Stifel analyst Tore Svanberg remarked, "A genuine revival in analog market growth remains elusive."

Sequentially, fourth-quarter revenue from industrial and automotive sectors saw a single-digit decrease. While the Chinese automotive market showed growth, it was insufficient to counterbalance weakening trends in Europe, the U.S., and Japan, according to CEO Haviv Ilan during an earnings call.

Although the analog segment posted a 2% revenue increase in the fourth quarter—ending an eight-quarter decline—the industrial and automotive sectors, which constitute a significant portion of revenue, are yet to hit rock bottom, stated Ilan.

Furthermore, TI confirmed no knowledge of any investigations by China's commerce ministry into the company regarding U.S. government subsidies' alleged detrimental effects on the semiconductor sector, as mentioned by CEO Ilan during an analyst inquiry.
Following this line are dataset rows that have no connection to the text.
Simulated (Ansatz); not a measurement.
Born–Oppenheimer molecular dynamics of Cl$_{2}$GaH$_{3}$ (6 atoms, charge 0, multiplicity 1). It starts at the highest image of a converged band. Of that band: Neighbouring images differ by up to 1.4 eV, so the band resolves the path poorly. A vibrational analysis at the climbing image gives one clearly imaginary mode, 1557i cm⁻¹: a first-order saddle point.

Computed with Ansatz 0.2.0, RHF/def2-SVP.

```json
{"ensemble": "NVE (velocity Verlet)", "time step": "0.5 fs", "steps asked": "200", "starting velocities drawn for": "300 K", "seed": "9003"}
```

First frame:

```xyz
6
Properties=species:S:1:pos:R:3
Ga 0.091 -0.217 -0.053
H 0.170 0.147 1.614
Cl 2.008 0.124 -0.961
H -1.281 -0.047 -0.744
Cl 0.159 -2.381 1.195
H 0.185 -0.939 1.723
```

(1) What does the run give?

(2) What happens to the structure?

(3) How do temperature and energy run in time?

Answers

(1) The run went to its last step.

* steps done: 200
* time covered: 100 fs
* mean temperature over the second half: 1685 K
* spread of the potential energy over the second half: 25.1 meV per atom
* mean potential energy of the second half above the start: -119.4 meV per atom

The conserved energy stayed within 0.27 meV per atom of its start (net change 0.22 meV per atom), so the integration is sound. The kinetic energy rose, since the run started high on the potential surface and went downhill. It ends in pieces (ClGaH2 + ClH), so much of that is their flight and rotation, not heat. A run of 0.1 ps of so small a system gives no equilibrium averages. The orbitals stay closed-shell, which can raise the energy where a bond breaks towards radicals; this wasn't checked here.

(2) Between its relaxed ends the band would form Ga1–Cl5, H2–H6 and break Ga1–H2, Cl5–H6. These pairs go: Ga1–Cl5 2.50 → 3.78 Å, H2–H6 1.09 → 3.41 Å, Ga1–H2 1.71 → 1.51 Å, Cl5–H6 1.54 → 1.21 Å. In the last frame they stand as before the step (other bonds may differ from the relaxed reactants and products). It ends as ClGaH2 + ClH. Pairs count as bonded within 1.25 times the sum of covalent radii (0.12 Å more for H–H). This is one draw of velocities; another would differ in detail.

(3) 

For the first quarter, the company projected earnings between 94 cents and $1.16 per share, below the analyst consensus of $1.17 per share based on LSEG data.

Due to elevated inventory levels in these markets, TI aims to reduce factory output to manage fixed costs efficiently. The surplus inventory is expected to impact gross margins in the short term, as mentioned by Summit Insights analyst Kinngai Chan.

TI's fourth-quarter inventory stood at $4.5 billion, a $231 million increase from the previous quarter. The company reported fourth-quarter revenue of $4.01 billion, surpassing estimates of $3.88 billion.